During the 2021 Jewish Disability Awareness, Acceptance and Inclusion Month (JDAIM) this past February, Jewish Family Service introduced the concept of Supported Decision-Making (SDM) to the community. On Sept. 30, JFS is running a program specifically geared towards educators, service agencies and other professionals to help them understand that SDM is an alternative to traditional guardianship.
SDM involves the individual with a disability (aka “decision-maker”) to select trusted advisors, such as friends, family members or even professionals, to serve as supporters. These supporters agree to help the decision-maker to understand, consider and navigate complex decisions. Ultimately, the individual with disabilities makes the final decision. This is an alternate model from that of guardianship, where an adult with a disability is deemed incapticated, and the court will appoint a guardian to act on behalf of the adult and make decisions for them. As a result, the adult with disability loses their rights.
“It is important these professionals know and understand the alternatives to guardianship, as SDM might not be a well-known option and instead of recommending guardianship, other options can be explored first,” said JFS Disability Liaison Amanda Thomas, Ph.D. “SDM is a nationally recognized process for assisting people with life choices, without removing an individual’s independence or self-determination. SDM will look different for everyone. We all have used SDM in one way or another for life decisions (like buying a house or a car).”

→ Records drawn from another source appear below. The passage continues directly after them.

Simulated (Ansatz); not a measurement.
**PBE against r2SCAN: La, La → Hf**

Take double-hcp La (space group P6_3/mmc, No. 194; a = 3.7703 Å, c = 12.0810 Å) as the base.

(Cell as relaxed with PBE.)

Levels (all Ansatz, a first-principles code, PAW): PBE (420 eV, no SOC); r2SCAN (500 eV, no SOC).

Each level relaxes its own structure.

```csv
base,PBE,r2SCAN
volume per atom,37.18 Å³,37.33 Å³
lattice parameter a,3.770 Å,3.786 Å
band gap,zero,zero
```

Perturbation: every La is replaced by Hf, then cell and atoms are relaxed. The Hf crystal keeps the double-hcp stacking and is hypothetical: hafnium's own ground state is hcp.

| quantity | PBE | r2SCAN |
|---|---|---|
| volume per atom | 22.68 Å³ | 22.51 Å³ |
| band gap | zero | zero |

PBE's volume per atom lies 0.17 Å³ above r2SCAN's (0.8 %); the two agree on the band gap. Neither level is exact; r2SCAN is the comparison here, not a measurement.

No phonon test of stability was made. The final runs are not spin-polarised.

The Sept. 30 program is co-sponsored by JFS and Lehigh Valley Center of Independent Living (LVCIL), who have formed a partnership to educate, implement and advocate for SDM in the Lehigh Valley. Thomas is the program manager of LVCIL’s Adaptations group, which works with adults with disabilities. She joined the JFS staff this summer as their new disability liaison.
Thomas’s doctorate is in special education, and she has over 13 years of experience working with individuals with disabilities as a classroom teacher, adjunct professor, researcher and program manager. In addition to the SDM event, she is already beginning to look at the programming for next year’s JDAIM and to plan other initiatives on disability awareness, such as inclusive practices for clergy. She is also hoping to present a program in the future for adults with disabilities to help them understand SDM and their rights.